Juventus Shareholders Meeting Photo by Juventus FC/Juventus FC via Getty Images

Rather than put his energies into helping the team rebound, he instead threw himself into the Super League. That, of course, flamed out spectacularly. In the process he turned Juventus into a team at the forefront of the European club scene, whose president was chairman of the European Club Association and a seemingly deep friendship with the president of UEFA, into a pariah with absolutely no influence on how the game will move forward and the undying enmity of that same confederation president, who he had publicly and spectacularly stabbed in the back.

Along the way the Ronaldo experiment ended in an implosion, with Ronaldo waiting until the last days of the transfer window to demand an exit and put Juve in the worst position possible to force a move.

Frankly, Agnelli’s resignation right then and there wouldn’t have been out of line. The fact that he has spent the last six months continually recommitting Juve to the Super League and insisting that the project — which now only consists of three teams — is viable only exacerbates the problem. Had he spent that time actually addressing Juventus’ problems, the team might be in better shape.

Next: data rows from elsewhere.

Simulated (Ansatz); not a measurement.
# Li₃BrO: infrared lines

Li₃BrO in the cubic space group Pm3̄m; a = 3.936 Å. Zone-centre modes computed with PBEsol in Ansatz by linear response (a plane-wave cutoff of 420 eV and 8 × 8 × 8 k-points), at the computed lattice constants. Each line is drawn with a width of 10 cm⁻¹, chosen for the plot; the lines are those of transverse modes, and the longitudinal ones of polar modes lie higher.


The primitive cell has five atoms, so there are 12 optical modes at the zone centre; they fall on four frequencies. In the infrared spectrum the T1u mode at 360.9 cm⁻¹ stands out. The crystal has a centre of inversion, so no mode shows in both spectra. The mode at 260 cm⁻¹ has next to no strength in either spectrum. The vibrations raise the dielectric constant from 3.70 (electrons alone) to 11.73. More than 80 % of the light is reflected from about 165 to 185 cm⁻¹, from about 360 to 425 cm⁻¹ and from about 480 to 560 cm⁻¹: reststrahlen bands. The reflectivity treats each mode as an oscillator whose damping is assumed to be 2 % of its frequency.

Between the Super League, the flameout of the Ronaldo experiment, and the team dropping to lows it hadn’t seen since before his tenure started, Agnelli’s last six months can only be described as an epic fail on an epic scale. In most other business settings, a chief executive wouldn’t have survived this much failure. As much as he deserves his place in the club’s lore for the run he put the team on, he has derailed the project he started, and he needs to be held responsible for that. He should step down, and failing that, Exor chairman John Elkann should remove him. Who should replace him is, frankly, immaterial, although it might behoove those in charge of such a search to move outside the Exor bubble for a fresh perspective. But Agnelli’s performance the last few years has ended up being detrimental to the team, and his tenure as president needs to end.